The Ghana Enterprises Agency (GEA) has reaffirmed its commitment to the successful implementation of the 24-hour economy policy by empowering Micro, Small, and Medium Enterprises (MSMEs) with enhanced productivity and efficiency strategies.
Through a partnership with the United Nations Industrial Development Organisation (UNIDO), GEA is providing training on the KAIZEN methodology to MSMEs and Business Advocacy Center (BAC) managers. The initiative, funded by the Japanese government, aims to enhance sustainable productivity, eliminate waste, and improve cost management—key components in preparing businesses for a round-the-clock economy.
Margaret Ansei, CEO of GEA, emphasized that the policy would drive job creation, increase exports, and stabilize the economy. She noted that the agency is leveraging technology and business development services to modernize MSMEs, aligning with President John Dramani Mahama’s vision for economic transformation.
She added that the agency has positioned itself well, ready for the implementation of the
24-hour economy policy.
She highlighted the potential of the 24-hour economy, saying the agency through its Business Advocacy Centers (BACs) was supporting and empowering, and providing standardized business development services for Micro, Small and Medium Enterprises (MSMEs) to improve production and packaging to meet international standards for export.
“So, the 24-hour economy comes because if you are doing, you will fill your capacity and you will need more numbers.
“So one job, three people, three shifts and it helps export, promotion, create employment, help the economy to grow and stabilize our currency,” Ms Ansei stated.

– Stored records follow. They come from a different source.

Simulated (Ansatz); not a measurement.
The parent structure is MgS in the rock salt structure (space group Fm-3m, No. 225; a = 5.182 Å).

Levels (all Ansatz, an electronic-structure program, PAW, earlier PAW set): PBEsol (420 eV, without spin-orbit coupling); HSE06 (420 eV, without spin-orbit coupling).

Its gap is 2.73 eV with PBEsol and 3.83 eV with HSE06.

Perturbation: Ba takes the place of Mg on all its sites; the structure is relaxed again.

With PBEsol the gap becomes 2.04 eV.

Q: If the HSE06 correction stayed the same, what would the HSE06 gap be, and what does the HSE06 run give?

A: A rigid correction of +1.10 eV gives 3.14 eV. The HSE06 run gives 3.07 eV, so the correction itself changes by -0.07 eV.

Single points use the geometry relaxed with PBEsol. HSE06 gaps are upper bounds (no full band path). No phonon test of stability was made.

She was speaking in an interview with the media on the side-lines of the opening session of a-10
“Kaizen On-the-Job-Training” workshop underway at Dumasua in the Sunyani West
Municipality of the Bono Region.
The United Nations Industrial Development Organisation (UNIDO) is organizing the training being attended by managers of the BACs and some MSMEs in line with the GEA partnerships project tilted “Project for Expanding the Kaizen Initiative by Enhancing Sustainable Agribusiness” It is being implemented by UNIDO with funding from the Japanese government with the focus of Kaizen in sustainable productivity and quality improvements through elimination of waste and efficient cost management.
Ms Ansei said the project implementation fitted the government’s efforts in boosting production through the 24-hour economy and accelerated export development initiatives, saying MSMES development formed a key part in the ‘reset agenda’ of President John Dramani Mahama.
“As we seek to promote, modernize, and accelerate MSMEs development, the strategy will anchor on leveraging on technology and digitalization as a catalyst in the promotion and development of the MSMEs.
“We further seek to provide standardized business development services through a service providers’ certification regime where quality can be guaranteed which is currently lacking in Ghana’s business ecosystem.
“Mediocrity in service delivery cannot lead us to achieve the vision of the 24-hour economy and we are aligning with development partners and private sector on key MSMEs development priorities through effective engagement and mutual adherence to corporate values,” she stated.
The concept of the Kaizen project, Mr Kipo Dari, the National Project Coordinator, UNIDO, explained focused on sustainable operational efficiency with emphasis on productivity and quality enhancement while “promoting workers welfare is a perfect fit for any policy prescriptions aim at boosting production capacity.”
UNIDO Kaizen Expansion Project has
incorporated a digital solution known as UNIDO
Smart Performance Analytics with Real Time Kaizen (U-SPARK) as a tool for sustainable enterprise performance management, he explained.
Mr Dari said he was optimistic that with effective collaboration “we can little by little make significant contributions to the 24-hour policy of President Mahama’s government, your
government, our government by leveraging first on the strengths before looking at the opportunities out there.”